My new M1 Garand

Chipperman

New member
Finally bought a Garand a couple of weeks ago at a small gun shop.
Can't wait to shoot it, but the weather has not been cooperative. Anyway, a few questions:

How do I tell if it's a Danish Garand? I tried searching here and some M1 sites, but have not found info about Danish markings. According to the SN, the rifle was made 1955-1957, so it's pretty late. There are no marks on the reciever that I can see, other than the usual ones. I'm thinking it's not a Dane because of that.

The stock pieces are in reasonable shape, but they are all different types of wood. :( The main stock has white paint on the bottom of the grip that says "66". The cartouche, if there was one, is no longer present on the side of the butt.

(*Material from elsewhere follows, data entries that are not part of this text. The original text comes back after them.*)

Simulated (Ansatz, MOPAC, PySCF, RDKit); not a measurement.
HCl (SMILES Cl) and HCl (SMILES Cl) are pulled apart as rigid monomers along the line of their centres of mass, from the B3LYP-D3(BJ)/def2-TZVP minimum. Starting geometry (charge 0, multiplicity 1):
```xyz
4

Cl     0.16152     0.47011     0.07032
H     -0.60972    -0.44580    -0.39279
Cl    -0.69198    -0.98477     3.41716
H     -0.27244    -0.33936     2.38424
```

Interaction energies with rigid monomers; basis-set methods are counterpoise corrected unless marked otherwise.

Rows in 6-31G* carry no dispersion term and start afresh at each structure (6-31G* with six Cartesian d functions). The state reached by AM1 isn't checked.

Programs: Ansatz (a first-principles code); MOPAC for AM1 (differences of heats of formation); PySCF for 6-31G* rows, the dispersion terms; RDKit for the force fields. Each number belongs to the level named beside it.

How necessary is the "M1 takedown tool"? Is there anything I can't do with a good tool set at home? I figure I'll get one anyway for coolness factor, but do I need one right away?

When loading clips, you are supposed to have the uppermost cartridge to the left (when looking from the primer end), correct? Will the rifle function normally if you reverse that?

I don't know what it is about this rifle, but I love it already and I haven't even firred it. The weight and balance, the history, the inherent accuracy. I'm giddy.

There are many like it, but this one is MINE :cool:
 

30Cal

New member
The Danes usually have a 5 or 6 digit stamped rack number above the lower sling swivel. Other than that or Danish parts, I don't know if there's any positive indicators.

Takedown tool is useful, but not necessary for normal cleaning. I keep an M10 type tool (which doubles as a handle for those wretched segmented cleaning rod) that I keep in the buttstock which is handy if you want to strip the bolt down.

Ty
 

Chipperman

New member
Thanks for the reply.

Are you saying the stamp is on the swivel itself, or the stock next to the swivel? I don't have it in front of me, but do not recall seeing anything there.
 

Noban

New member
Chipperman - I've loaded clips either way and they seem to work fine. I do find that having the top round to the right makes loading easier for me as it facilitates a straighter push down with the thumb (small hands).
 

Dave P

New member
Danes

How to tell if its Danish: looks for crumbs, ants and matching coffee stains!:D


Serial Number: Look for 3/8 " numbers stamped into stock at rear sling swivel.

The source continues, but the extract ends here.